The Community Planning Program, formerly the Countryside Program, has been working since 1996 to promote sustainable urban, suburban, rural and exurban development patterns across Ohio. CPP is part of the Center for Community Planning and Development. We work with local officials (City/Village Councils, township trustees, zoning/planning commissions and boards; planning, zoning and building staff); landowners; developers and the real estate community; designers and planners; and the general public. We partner with local communities; County Planning Commissions and Soil and Water Districts; conservation groups and land conservancies; development groups; and State and Federal agencies to achieve a balanced approach.
- We provide education through workshops, presentations, and individual discussion sessions.
- We provide technical assistance on a wide variety of planning, zoning, development, and conservation projects and processes.
- We conduct and participate in research that can contribute to better decision making in our region.

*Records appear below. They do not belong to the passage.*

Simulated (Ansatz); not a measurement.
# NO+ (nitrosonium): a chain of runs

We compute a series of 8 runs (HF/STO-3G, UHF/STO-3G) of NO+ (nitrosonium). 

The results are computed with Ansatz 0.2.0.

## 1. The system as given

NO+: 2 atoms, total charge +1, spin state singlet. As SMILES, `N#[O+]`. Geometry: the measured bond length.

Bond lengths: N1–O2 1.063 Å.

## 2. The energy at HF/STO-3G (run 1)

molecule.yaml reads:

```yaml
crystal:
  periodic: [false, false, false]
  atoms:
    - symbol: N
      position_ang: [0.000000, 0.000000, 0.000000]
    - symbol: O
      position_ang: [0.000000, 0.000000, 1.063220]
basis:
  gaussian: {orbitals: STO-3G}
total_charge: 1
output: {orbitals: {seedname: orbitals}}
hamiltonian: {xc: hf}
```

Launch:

- We act as a resource and clearinghouse for those in the State of Ohio who are working to achieve a balance of conservation and development.
Ohio Balanced Growth Program: Best Local Land Use Practices
The Ohio Balanced Growth Program was begun in 2006 by the Ohio Lake Erie Commission, in response recommendations of the Ohio Balanced Growth Task Force, and also was a statewide program from 2009-2013 under the Ohio Water Resources Council. Kirby Date managed the outreach component of the Program, known as Best Local Land Use Practices (BLLUP) through 2016. The BLLUP program provides education, technical assistance, and research support to local governments in Ohio, focused on implementation of Balanced Growth Policy at the local government level. For more information see the Ohio Balanced Growth web site.
Community and Neighborhood Planning
The Community Planning Program works with communities and neighborhoods to provide a variety of planning services ranging from comprehensive planning to historic districts, zoning reviews to commercial market studies. Our philosophy is to provide affordable services that help to develop leadership capacity within the community. The Program assisted Southington Township, Trumbull County, on their Comprehensive Plan. The plan is innovative because it was prepared by township citizens themselves, with mentoring from staff of the Community Planning Program, using the “Small Communities Planning Toolkit”, developed by the Program. The Program has also assisted the Village of Middlefield and the City of Olmsted Falls with retail and housing market studies, site suitability analyses, and downtown studies, including visitor questionnaires and merchant interviews.
The Community Planning Program has also completed a downtown district plan for the Village of Jefferson in Ashtabula County. The plan involved assessment of current conditions including historic buildings and economic uses, and evaluation of alternatives for balancing historic preservation with economic development. The Village chose to adopt a Local Historic District and become a Certified Local Government in cooperation with the Ohio Historic Preservation Office.
Other projects include retail market analyses for six Cleveland neighborhoods; an economic base analysis for the Village of Middlefield; and a retail and housing analysis for the City of Olmsted Falls. We are currently working on a comprehensive housing analysis for the City of Oberlin. Under our work on the Balanced Growth Program, we have completed code reviews for a number of communities, including the City of Geneva, City of Sandusky, City of Vermilion, Village of Bay View, Montville Township, and others. A code review related to housing management issues and green building was completed for the City of Kent in 2015.
If you are interested in pursuing similar ideas for your community, please contact Kirby Date at 216-687-5477.
Staff of the Center for Community Planning and Development conducted a research project for the Ohio Department of Transportation which looked at the relationship of Balanced Growth land use policy to transportation benefits. This was a collaborative project of the Levin College of Urban Affairs and the Washkewicz College of Engineering and was completed in 2014.